I'll aim to get a vote up over the weekend.
I need vote for this, please.
Yeah, this debate is a forgone conclusion.
I published an argument with an actual calculations. Hes gonna have to try much harder now to complete this debate.
How so?
Its like watching a bunch of 4 year olds trying to figure out advanced math.
You're right, it just felt hyperbolic until i did the calculations myself, as understandably it sounds like a lot for so little people.
"3 acres is barely enough as you said vegetables alone take up the entire space and more, this isn't even factoring fruits. So Cons case is pretty doomed either way with even a vegan diet as you still need 10 per person."
Oh absolutely, it should be fun to watch his response.
Examining your line of reasoning, I think you functionally misunderstand the distinction I am creating between the average amount of land and the amount of land required for lasting self sufficiency concerning food production. This is not only a critical, but imperative reason as to why you are incorrect with your assessment. You posit that selecting everything for two people only goes up to 15. This is immaterial as the average American family is composed on 3 people.
3 acres is barely enough as you said vegetables alone take up the entire space and more, this isn't even factoring fruits. So pros case is pretty doomed either way with even a vegan diet as you still need 10 per person.
You can literally do the calculations yourself on the site, and change family size etc. I'm not disagreeing with you but even if i put it to two people and click literally everything available it only goes up to 20. We dont need all the different types of animals to survive. Admittedly its still too much for con to probably argue against it still being viable but your sources are still likely highballed but they're still in the same range of course so its not much of a complaint.
I gave a range of 15-41 (should be 51) and used the lowest number for my calculations. Do you personally see such a difference as highballing or ridiculous, or is it a case where you did not fully read my argument and observe the figures I used for calculation of the minimum land requirements? Regardless, your source is speaking specifically about feeding one individual " for a year," something we can ascertain is irrelevant to the current predicament as my figures illustrate the amount of land required for for food self sufficiency permentantly.

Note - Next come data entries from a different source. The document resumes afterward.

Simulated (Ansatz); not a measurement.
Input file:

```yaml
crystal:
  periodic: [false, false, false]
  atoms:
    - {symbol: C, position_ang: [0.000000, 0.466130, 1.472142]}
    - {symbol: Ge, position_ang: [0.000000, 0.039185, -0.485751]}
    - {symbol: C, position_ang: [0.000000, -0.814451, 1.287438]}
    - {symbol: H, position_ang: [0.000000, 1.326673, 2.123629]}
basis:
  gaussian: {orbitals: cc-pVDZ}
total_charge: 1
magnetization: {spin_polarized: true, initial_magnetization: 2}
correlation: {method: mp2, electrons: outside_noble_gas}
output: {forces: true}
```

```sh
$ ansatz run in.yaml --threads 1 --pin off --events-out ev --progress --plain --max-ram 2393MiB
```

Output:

Here's a calculator you can use to see.
https://permaculturism.com/how-much-land-does-it-take-to-feed-one-person/
"To produce enough food to feed a family of four for a year, provided you have a suitable climate condition, you’ll need about 13 acres of land if you’re growing all sources of meat on your farm and 7 acres if you’re raising just pigs. Remember pathways are necessary for easy farm access, and at least 0.5 acres of land should be invested in that."
Novice admittedly highballs it massively with 40 acres, that's ridiculous in most cases unless you're trying to be more than self sufficient but sell to others.
Even for a vegan diet for 1 person you still take up over 3 acres per one person.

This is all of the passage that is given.